Why Are Women Leaving – And Men Are Calling It “Loneliness”

By Rosalina Valentine, Junior Reporter

The fashion, beauty coverage, and celebrity style magazine VOGUE, published an article on October 29, 2025, titled “Is having a boyfriend embarrassing now?” by Chanté Joseph. This piece quickly made headlines and sparked controversies all around social media platforms. But is it true? Is having a boyfriend embarrassing, nowadays? And if women are embarrassed of men, did these feelings cause the so-called “lonely men epidemic?”

Women are not embarrassed of dating men. However, a relationship with a man, nowadays, often entails performing emotional labour, tolerance, and even sacrifice of personal goals for a relationship that feels one-sided. In her article, Joseph highlights this largely unspoken shift in straight relationships. Joseph’s article focused on her perspective of the relationships within heterosexual relationships, and how women are beginning to take control of this situation. Women have raised their standards faster than men were able to adapt. The resulting male loneliness is not an accident or a mystery, but is the result of women choosing independence over relationships that demand more emotional, physical and mental labour than they return.

It's no secret that women prefer to be in the comfort of themselves, or other women, rather than the environment of a man. Women are no longer willing to absorb emotional neglect, immaturity, or entitlement in the so-called name of ‘love’. This cultural frustration has become visible, and is reflected in music, film, and television. Artists such as Sabrina Carpenter, Ariana Grande, and TWICE, spread the awareness around relationship imbalance, and emotional inequality.

The VOGUE article takes this a step further, and notes that social media behaviour has changed alongside this shift. Straight women still signal relationships, but subtly: a hand on a steering wheel, wearing a larger size of a coat/sweater, or the back of someone’s head, rather than showcasing their partner or full pictures of their partner. The boyfriend exists, but off-stage. Visibly has become selective. Joseph explains, women want to “straddle two worlds; one where they can receive the social benefits of having a partner but also not appear so boyfriend obsessed...”

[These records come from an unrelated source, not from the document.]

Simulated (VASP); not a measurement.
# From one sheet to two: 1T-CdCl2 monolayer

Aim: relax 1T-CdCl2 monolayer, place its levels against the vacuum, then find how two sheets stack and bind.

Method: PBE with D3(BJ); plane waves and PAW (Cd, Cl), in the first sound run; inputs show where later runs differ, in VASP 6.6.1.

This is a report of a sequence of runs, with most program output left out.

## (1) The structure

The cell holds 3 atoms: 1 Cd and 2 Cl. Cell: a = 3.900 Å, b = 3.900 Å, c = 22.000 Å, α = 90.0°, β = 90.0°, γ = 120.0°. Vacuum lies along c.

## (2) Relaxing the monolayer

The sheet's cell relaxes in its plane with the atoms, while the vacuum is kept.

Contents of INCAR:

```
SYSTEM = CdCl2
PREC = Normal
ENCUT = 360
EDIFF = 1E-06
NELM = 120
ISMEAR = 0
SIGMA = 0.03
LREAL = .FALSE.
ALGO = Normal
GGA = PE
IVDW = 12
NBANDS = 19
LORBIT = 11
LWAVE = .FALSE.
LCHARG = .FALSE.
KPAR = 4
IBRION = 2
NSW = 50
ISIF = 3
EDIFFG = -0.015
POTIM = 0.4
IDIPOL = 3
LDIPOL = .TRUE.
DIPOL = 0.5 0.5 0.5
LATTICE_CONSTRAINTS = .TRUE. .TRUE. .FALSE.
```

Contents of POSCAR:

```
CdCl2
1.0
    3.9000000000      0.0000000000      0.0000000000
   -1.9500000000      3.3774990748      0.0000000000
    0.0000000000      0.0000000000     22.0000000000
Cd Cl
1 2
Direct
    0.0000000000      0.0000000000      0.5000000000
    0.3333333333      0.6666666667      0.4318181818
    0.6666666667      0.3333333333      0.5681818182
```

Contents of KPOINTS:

Women are not embarrassed by love or being in a relationship. They are being more cautious of what intimacy now costs. For centuries, women have been pressured by society to prioritize relationships as markers of success, while those who remained single were shamed. That expectation is slowly crumbling. As Joseph observes, women are being forced to “reevaluate our blind allegiance to heterosexuality.” Many have simply outgrown roles that require caretaking rather than mutual partnership. This has given women an opportunity to focus on themselves, and the freedom to follow a new path in their lives.

This is where the so-called “lonely men epidemic” enters the conversation. As women withdraw from the unequal dynamics, men often experience the absence not as feedback, but as isolation. What women are describing as boundaries, men are referring it as “abandonment.” In response, male loneliness has increasingly been popular through social media platforms, while framing women's actions as “mistreatment” rather than a consequence.

Joseph's article captures this cultural moment with precision. It has sharpened women’s approach to new relationships and even exposes how heterosexual relationships require to defend dynamics they no longer accept. The bare minimum is no longer accepted and instead, it is shamed. The thought of doing something does not equal the action of doing it. The embarrassment Joseph describes is not about men themselves, but what women are expected to tolerate in order to love them. As she concludes, “Obviously, there’s no shame in falling in love. But there’s also no shame in trying and failing to find it — or not trying at all.”

Chanté Joseph’s article does not ridicule love, instead it shares women’s withdrawal of relationships, and the precautions they take when it comes to dating. Women are not rejecting intimacy; they are rejecting the men’s bare minimum. As women disengage from relationships that no longer serve them, men are left confronting a loneliness they were never used to. Until intimacy becomes mutual rather than one-sided, independence will continue to feel safer than partnership, and silence will continue be chosen.